Thomas Nigro is an accomplished artist, craftsman, martial arts master, and professional chef. He is the founder of T. Nigro Studio, a working gallery which showcases his diverse works of aboriginal inspired art.
Born and raised in NYC, Thomas graduated from Manhattan College in the Bronx, during which time he trained and studied jujitsu and karate under Grand Master Jonathan Stewart. Thomas is a certified instructor and black belt in "Stewart's American Martial Arts System" (SAMAS) and recipient of numerous awards and commendations in the field of martial arts. While both training in and teaching the SAMAS system, Sensei Thomas Nigro traveled the world and participated in numerous exhibitions and seminars throughout Europe.
He lived in Poznan, Poland in the 1990's establishing a SAMAS chapter there. While abroad, Thomas encountered a vast and varied art culture which greatly influences his current work and approach to art and life. Upon returning to the States, Thomas enrolled in culinary school and upon graduation was employed in some of NYC's premier restaurants, including La Caravelle and Fluer de Sel, performing chef duties of every level.
After several years in the hectic kitchens, Thomas chose a more serene life path. He moved to Cape Cod, Ma, which he now calls home. It is here that he embraced his true calling: creating unique works of art. Cape Cod's motivating energy has led him on his current path of art development. He generally paints with acrylics on canvas and wood, often using recycled and reclaimed materials. He has received acclaim and awards for his art, and his works are found in private collections throughout the US, South America, Australia, and Europe.

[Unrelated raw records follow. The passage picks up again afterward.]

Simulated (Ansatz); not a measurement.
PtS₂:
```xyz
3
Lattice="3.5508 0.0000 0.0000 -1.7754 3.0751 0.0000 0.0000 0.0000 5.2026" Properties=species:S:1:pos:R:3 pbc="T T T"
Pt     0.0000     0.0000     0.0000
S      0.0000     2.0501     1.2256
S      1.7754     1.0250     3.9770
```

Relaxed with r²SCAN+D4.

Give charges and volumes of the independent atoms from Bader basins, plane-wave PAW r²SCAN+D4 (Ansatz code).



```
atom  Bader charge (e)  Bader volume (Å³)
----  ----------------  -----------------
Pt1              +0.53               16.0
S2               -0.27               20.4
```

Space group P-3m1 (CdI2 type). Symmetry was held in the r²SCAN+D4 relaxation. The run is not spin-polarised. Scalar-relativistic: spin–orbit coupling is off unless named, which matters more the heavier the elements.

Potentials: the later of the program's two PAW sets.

I must paint. I must create. Days when I cannot do this are days in which
I have not followed my life calling and therefore days lost. As I have gotten
more "mature" this thought is stronger and the need to create greater, I must
do art, it is who I am.
My works develop organically, first with a basic idea, which I sketch quickly on any handy scrap of paper. This idea is then enlarged and developed in my mind, as well as on paper. Once I am able to see a "real" outline of design I sketch this onto my "canvas." Now, for me, the enjoyment begins as colors and design elements begin to form in front of me. Rarely, if ever, do I have colors and internal design elements predetermined, they develop as the piece grows. As the work comes to life it speaks, telling me what colors and elements are required. It decides. And at some point with each of my pieces I feel an emptiness, it is when it ceases communicating to me and I know then my work is done and the piece is complete. It is here that it begins to speak to others. What you see when you look at my art is between you and the piece, if it is speaking to you, you will know it.